After 20 Years, Assassin's Creed Boss Leaves Ubisoft as Tencent-Backed Spinoff Takes the Reins
Image credit: Legion-Media

Studio hails Marc-Alexis for years of game-shaping influence, crediting him with helping forge Assassin’s Creed into the franchise it is today.

Assassin's Creed just lost one of its longtime architects. Marc-Alexis Cote has exited Ubisoft after roughly 20 years, and the timing is hard to ignore: Ubisoft is spinning up a new outfit, Vantage Studios, to run Assassin's Creed and a few other flagship series, with money coming in part from Tencent.

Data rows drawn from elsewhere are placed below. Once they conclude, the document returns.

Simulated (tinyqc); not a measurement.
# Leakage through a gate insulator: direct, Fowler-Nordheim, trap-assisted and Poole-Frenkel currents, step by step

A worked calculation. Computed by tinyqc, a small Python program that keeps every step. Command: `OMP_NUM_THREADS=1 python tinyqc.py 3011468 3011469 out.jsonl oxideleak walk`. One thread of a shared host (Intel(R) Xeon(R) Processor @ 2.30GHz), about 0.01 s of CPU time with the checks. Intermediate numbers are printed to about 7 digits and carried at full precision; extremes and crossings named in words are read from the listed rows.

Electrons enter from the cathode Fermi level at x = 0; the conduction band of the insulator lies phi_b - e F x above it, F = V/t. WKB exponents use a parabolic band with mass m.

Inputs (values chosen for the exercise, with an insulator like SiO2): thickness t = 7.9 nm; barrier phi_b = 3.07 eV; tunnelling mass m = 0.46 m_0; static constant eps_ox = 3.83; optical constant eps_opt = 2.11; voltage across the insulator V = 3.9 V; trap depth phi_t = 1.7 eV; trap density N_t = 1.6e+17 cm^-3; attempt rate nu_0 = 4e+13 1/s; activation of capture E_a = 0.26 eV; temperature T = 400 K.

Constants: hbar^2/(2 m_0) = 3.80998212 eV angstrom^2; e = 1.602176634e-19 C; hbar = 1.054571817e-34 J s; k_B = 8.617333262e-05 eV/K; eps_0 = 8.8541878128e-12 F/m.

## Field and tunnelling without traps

So what is Vantage Studios and why now?

  • Ubisoft announced a company-wide reorg back in March 2025. Out of that comes Vantage Studios, a new venture that reportedly started operating on October 1.
  • Vantage is taking point on Assassin's Creed, Far Cry, and Rainbow Six. Think of it as a hub for the big brands.
  • Funding is partially from Tencent. Ubisoft still positions itself as the creative driver, but the financing is not purely internal.
  • Early chatter says the goal is less top-down control. Individual game teams are expected to have more direct say over their projects instead of everything being bottlenecked at the center.

Cote is out, by choice, after the reshuffle

Ubisoft says Cote chose to move on following the March restructuring. In a note shared with press, the company did the usual heartfelt thank-yous and credited him with helping define Assassin's Creed over the years. Internally, an email later echoed by VGC said he was offered several ways to be part of the new leadership group shaping strategy, but he declined and decided to start his next chapter elsewhere.

What he did there

Cote joined Ubisoft in 2005 as a software engineer, cutting his teeth on PSP tie-ins like Open Season and Surf's Up. By 2008, he was a lead level designer on the fan-favorite Assassin's Creed: Brotherhood, and he kept climbing from there across multiple AC entries.

In 2022, he stepped into the role of vice president executive producer for Assassin's Creed. That meant two jobs at once: steering the overall direction of the franchise and being its public face. When Assassin's Creed Shadows drew racist backlash, he publicly condemned it, calling out the intolerance and the personal attacks aimed at the team.

What this means for Assassin's Creed right now

Short term, the franchise does not flip overnight, but expect the operating model to shift under Vantage. The idea of giving individual dev teams more direct control could be great for creative variety, or it could get messy if the guardrails are not clear. We will see which way it breaks.

On the more sensitive front: Ubisoft maintains it has creative control over the upcoming Assassin's Creed Mirage DLC. That content is set in Saudi Arabia, was announced in the country, and, per reports, even some employees worry it might be funded there. Ubisoft says it is steering the creative side regardless.

Bottom line

Cote leaving as Ubisoft reorganizes and hands its crown jewels to a new, partially Tencent-funded venture is not nothing. It is a real change in who calls the shots and how decisions flow. If the plan to decentralize actually sticks, the next wave of Assassin's Creed projects could feel more distinct from each other. Whether that is a win or a headache depends on execution.